The Graduate Record Examination (GRE) is a standardized exam that is designed to help a college or university determine if an individual has the reading, writing, and math skills that he or she needs to succeed in a graduate program. The exam, which is designed and administered by the Educational Testing Service (ETS), is divided into three main sections, and each section tests a different area of knowledge. These three sections include an analytical writing section, a quantitative reasoning section, and a verbal reasoning section. The analytical writing section requires you to write two essays, including an essay in which you will have to analyze an issue and an essay in which you will have to analyze an argument (the exam will offer two choices for the issue essay, but only one question for the argument analysis essay). The quantitative section requires you to answer 28 multiple-choice questions (and fill-in questions if you take the exam after August 2011) in which you must solve a mathematical problem, compare numbers and formulas, and use graphs and tables to find the correct answer. The verbal reasoning section is comprised of 30 multiple-choice questions that require you to choose the word (or set of words) that correctly completes the sentence, identify the antonym of a word, identify the pair of words that shares the same relationship as the other words in an analogy, and read and analyze passages.
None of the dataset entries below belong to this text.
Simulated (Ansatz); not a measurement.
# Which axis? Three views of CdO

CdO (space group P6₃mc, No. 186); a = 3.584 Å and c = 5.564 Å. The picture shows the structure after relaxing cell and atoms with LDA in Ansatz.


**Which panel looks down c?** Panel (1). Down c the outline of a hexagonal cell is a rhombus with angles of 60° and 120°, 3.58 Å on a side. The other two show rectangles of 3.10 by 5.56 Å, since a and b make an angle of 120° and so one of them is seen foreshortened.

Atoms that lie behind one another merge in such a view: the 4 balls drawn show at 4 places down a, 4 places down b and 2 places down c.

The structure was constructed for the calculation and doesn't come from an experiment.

In most cases, you will be required to take the GRE before you apply to a graduate program at an accounting school because graduate programs (both in and outside the accounting field) require you to submit your scores from the GRE or another similar exam before you apply. It is important to note that the GRE is not the only exam that you may be required to take and that there are some colleges and universities that prefer the GMAT or other similar examinations over the GRE. In other words, you may be required to take the GRE to enter a graduate program, but there are some universities that prefer applicants to take the GMAT or another similar examination instead of or in addition to the GRE. In fact, there are some graduate programs that will not require an individual to take any tests at all if he or she meets certain requirements. It is also important to note that the GRE is more difficult than most of the standardized exams that are currently in use; the average person taking the exam will choose the correct answer only around 45% to 60% of the time.
The GRE is scored on a scale, and you will receive a score on a scale of 0-6 for the analytical writing section, a score on a scale of 200-800 (or 130-170 if you take the exam after August 2011) for the quantitative reasoning section, and a score on a scale of 200-800 (or 130-170 if you take the exam after August 2011) for the verbal reasoning section. The GRE score that an individual must achieve in order to get into a particular school varies considerably from school to school, but the average GRE score for a student entering a graduate accounting program is typically between 680 and 780 for the quantitative reasoning section and 500 and 650 for the verbal reasoning section. The writing section is usually not a major component of the admissions decision for an accounting program.